For some time Alex played his music just as for entertainment and leisure. "I gave it up when I got married," he said. "I went back to farming for about eight or nine years and in all that time I didn’t play the guitar at all. But over the past two or three years I’ve started to get back into it."
Alex’s wife Sheree is his biggest fan and staunchest ally, and with his number two, three and four fans, children Jessica, Andrew and Brianna, the family is firmly behind Alex’s career move.
"She believed in me," Alex said fondly and with a touch of amazement. "She entered me into the Road To Tamworth competition in Kalgoorlie. I didn’t win, but I had some really good feedback. So she entered me into a couple more competitions. Finally we decided that if we were going to do this properly we would have to move across to the Eastern states. So we moved, finally settling in Kootingal just outside of Tamworth."
The competition phase of Alex’s career culminated in a finals berth at the 2005 Toyota Starmaker Awards. "That was certainly a great experience for me," he said. "Starmaker gave me so many opportunities. I met ROGER CORBETT there and gave him my four-track demo EP to see if he would consider producing my album. Luckily, he phoned and said yes."
"Roger was more than willing to let my individuality shine through on the album. I didn’t want to sound like every other bloke who’s gone through Star Maker and is now doing an album. I’m a bit older than most of them and I’ll admit I’ve got my own style pretty much worked out."

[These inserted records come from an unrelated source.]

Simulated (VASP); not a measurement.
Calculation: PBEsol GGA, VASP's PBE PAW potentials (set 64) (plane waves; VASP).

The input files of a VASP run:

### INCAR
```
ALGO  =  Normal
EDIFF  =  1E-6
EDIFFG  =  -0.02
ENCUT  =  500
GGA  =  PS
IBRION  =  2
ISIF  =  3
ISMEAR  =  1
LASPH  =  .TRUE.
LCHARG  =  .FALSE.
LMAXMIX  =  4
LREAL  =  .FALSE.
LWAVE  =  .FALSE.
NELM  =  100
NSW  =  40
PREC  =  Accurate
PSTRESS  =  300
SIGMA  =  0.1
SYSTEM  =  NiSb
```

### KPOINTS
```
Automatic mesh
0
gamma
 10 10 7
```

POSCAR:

"I went down there thinking that I had the songs all sewn up. To Roger’s credit, he did warn me that we would have to ‘do some work’ on the songs, but once we sat down together and we started to go through them, he made so much sense that the ‘bit of work’ became a real re-write. He’s just so great at getting to the nut of what the song is about. He taught me to be more precise about the subject and to use less words to say more. I never had any songwriting training before and I learned more in a few days than I had learned in all my life. I’m just so appreciative that he spent the time to do that."
The resulting album is the newly released Window Down with the first single and title track a vivid portrait of what is great about country life. "It’s something you really look forward to," Alex said. "That first rain after the dry, the smell of fresh turned earth, it can almost make you drunk. That song and Farmer’s Son are really about how passionate I am about small towns and country life in general."
Another of Alex’s memorable honest country songs is Daddy’s Boots; an autobiographical song about the heritage he’ll never leave behind. His own son Andrew is now the keen little boy following dad around the farm.
That’s what Alex Watt brings to country music - a real taste of small town farm boy whose boots are still treading the country soil.